Attorney General Josh Shapiro announced that Pennsylvania led a 19-state coalition to oppose a U.S. Department of Labor’s proposal that could expose millions of American workers to labor law violations and leave them without the ability to sue employers who commit those violations. The comment letter challenges the new rule that would complicate how states enforce labor laws and leave millions of workers vulnerable to labor violations.
In the letter, sent to U.S. Department of Labor (USDOL) Secretary Alexander Acosta, the attorneys general challenge USDOL’s proposed change to joint employer status under the Fair Labor Standards Act (FLSA), an interpretation that governs the liability of an employer who shares with another employer control over the terms and conditions of workers’ employment.

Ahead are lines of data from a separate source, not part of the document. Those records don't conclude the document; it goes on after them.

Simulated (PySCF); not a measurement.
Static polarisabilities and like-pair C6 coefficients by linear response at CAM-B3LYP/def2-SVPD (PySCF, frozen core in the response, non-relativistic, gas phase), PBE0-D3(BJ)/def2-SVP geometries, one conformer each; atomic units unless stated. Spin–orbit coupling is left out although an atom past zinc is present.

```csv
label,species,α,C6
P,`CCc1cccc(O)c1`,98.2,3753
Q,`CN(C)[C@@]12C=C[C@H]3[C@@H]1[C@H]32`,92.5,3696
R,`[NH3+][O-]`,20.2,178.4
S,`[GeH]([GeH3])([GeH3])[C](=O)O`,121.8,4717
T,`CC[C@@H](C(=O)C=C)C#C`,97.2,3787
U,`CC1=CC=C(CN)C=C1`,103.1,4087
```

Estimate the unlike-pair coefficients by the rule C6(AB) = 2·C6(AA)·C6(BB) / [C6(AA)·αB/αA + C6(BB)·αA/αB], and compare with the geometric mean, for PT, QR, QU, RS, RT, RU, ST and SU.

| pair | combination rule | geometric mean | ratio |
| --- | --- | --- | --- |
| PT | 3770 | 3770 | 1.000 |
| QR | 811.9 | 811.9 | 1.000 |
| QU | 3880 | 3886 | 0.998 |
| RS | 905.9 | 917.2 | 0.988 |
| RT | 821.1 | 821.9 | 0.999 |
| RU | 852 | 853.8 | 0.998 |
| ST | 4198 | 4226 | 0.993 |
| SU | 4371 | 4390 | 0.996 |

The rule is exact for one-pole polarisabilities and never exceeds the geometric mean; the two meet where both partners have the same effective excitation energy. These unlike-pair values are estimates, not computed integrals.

The joint employer rule protects workers whose employment and working conditions are controlled by more than one company. For example, a worker at a fast food chain can currently be considered an employee of both the locally-owned franchise and the national corporation. Or, a person who works at a warehouse through a temp agency can be considered an employee of both the warehouse and the temp agency. USDOL’s new interpretation would make it easier for employers to pass the buck and harder for workers to hold bad actors accountable.
“With this proposed change to Joint Employer Status, the U.S. Department of Labor risks undermining the very purpose of the Fair Labor Standards Act—to protect our workers,” said Attorney General Josh Shapiro. “Our labor laws must be consistent with the changing nature of our economy in order to adequately protect workers, and we must be able to hold employers accountable when they are not treating their workers fairly. I’m proud to stand with my colleague attorneys general on the side of millions of hardworking Americans who could be negatively affected if this rule goes into effect.”
Under USDOL’s proposed rule, joint employment would be determined by whether an employer hires or fires the employee, supervises and controls the employee’s schedule and working conditions, determines the employee’s rate and method of payment, and maintains the employee’s records. This means that an employer could avoid liability because they outsource these decisions, even though they have the final say.
According to the attorneys general, this proposal is inconsistent with the purpose of the FLSA – to protect workers – and ignores more than 30 years of private sector development during which the economy and the workplace have changed.
Further, the attorneys general write that DOL’s proposed rule does not reflect today’s workplace relationships, where businesses increasingly share employees using third-party management companies, independent contractors, staffing agencies, or other labor providers. By narrowing the scope of the joint employment, the DOL’s change will leave millions of workers vulnerable to unchecked violations of federal and state labor laws.
If the federal standard fails to encompass companies that pay for subcontracted employees while also controlling the terms of employment, the attorneys general contend that gaps in legal compliance will inevitably increase, leaving workers at greater risk of exploitation.
The comment letter was co-led by the attorneys general from Pennsylvania, Massachusetts, and New York, and joined by California, Connecticut, Delaware, Washington D.C., Illinois, Maryland, Minnesota, New Jersey, New Mexico, North Carolina, Oregon, Rhode Island, Vermont, Virginia, Washington, and Wisconsin.